Drivers beware a new crackdown could be driving in your direction. An ordinance is in the works that could have your car towed if you are a certain type of traffic violator.
If passed, this new ordinance is going to take things a step further. If you don't have your drivers license or insurance card before you get behind the wheel of a car, instead of getting a citation, your car would be towed.
To legally get behind the wheel of a car, you need insurance and a valid drivers license. If you think all drivers are obeying those laws, you're wrong.
"You have a suspended license?" CBS 8 asked.
"Yes, but I also have insurance. Yes, I am one of those people," said Fredrick Williams, who is driving with a suspended license.
He's not alone. In the first half of 2012, Montgomery Police cited over 13,000 drivers for driving without insurance or without a license. This is why City Councilman Glen Pruitt wants to enact harsher punishments for violators.
"What we are going to do is try to put some teeth behind it. So, if you get caught driving without insurance or driving on a suspended license, what I'm going to try to recommend to the council is that we tow your vehicle," said Pruitt.
As the law stands now, Montgomery Police can only issue a citation if your license is suspended for any reason other than DUI or if you are driving without insurance.

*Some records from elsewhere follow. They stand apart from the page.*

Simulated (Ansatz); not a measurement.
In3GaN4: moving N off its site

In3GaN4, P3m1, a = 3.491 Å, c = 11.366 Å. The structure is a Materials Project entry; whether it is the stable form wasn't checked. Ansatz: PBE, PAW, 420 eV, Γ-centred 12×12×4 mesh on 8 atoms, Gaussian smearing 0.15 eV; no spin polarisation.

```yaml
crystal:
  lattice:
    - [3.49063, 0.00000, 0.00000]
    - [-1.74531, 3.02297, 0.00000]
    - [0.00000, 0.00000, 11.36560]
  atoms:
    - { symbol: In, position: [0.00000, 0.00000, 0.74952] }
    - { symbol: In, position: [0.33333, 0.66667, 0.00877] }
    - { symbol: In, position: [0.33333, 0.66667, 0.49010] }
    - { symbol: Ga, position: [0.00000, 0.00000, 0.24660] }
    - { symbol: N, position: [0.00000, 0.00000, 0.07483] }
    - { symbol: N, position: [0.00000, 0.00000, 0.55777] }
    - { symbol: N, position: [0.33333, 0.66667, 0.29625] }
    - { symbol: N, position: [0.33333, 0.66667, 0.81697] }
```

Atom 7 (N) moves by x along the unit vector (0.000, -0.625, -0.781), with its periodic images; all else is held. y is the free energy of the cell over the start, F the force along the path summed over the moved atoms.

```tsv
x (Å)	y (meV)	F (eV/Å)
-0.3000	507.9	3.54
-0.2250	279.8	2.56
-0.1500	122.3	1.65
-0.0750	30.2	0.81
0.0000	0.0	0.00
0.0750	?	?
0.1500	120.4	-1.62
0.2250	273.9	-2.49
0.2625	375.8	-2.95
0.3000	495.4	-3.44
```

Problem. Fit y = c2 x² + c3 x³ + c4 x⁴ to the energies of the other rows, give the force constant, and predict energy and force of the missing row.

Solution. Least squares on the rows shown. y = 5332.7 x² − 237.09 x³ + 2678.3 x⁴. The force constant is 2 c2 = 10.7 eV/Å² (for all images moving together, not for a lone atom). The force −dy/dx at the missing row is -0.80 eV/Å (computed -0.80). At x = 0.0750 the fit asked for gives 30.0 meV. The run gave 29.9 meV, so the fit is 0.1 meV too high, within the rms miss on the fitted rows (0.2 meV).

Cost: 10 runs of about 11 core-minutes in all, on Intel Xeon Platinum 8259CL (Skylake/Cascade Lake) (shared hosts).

You can be ticketed and towed, but only if you are caught driving on a suspended license because of DUI or because your license had been revoked.
The problem is, Pruitt says, many of those drivers are getting into accidents.
"Us folks that are obeying the law are having to pay higher premiums because their insurance is going up because people don't have insurance or are on a suspended license," said Pruitt.
According to Montgomery Police, one in four cars involved in an accident in the city does not have insurance, but the idea of towing the violators is dividing some motorists down the double lines.
"It's the law, but to pull their car, I think a ticket should be sufficient," said Eddie Jarrett, who doesn't support towing cars.
"The law says you are supposed to have insurance. There needs to be some measure of accountability," said Roger Howard, who does support the working ordinance.
The ordinance is still in the early stages. Pruitt says they are hoping to have a draft of it in the next couple of months.
If it passes, Montgomery would be the first city in the state to begin a towing program like this.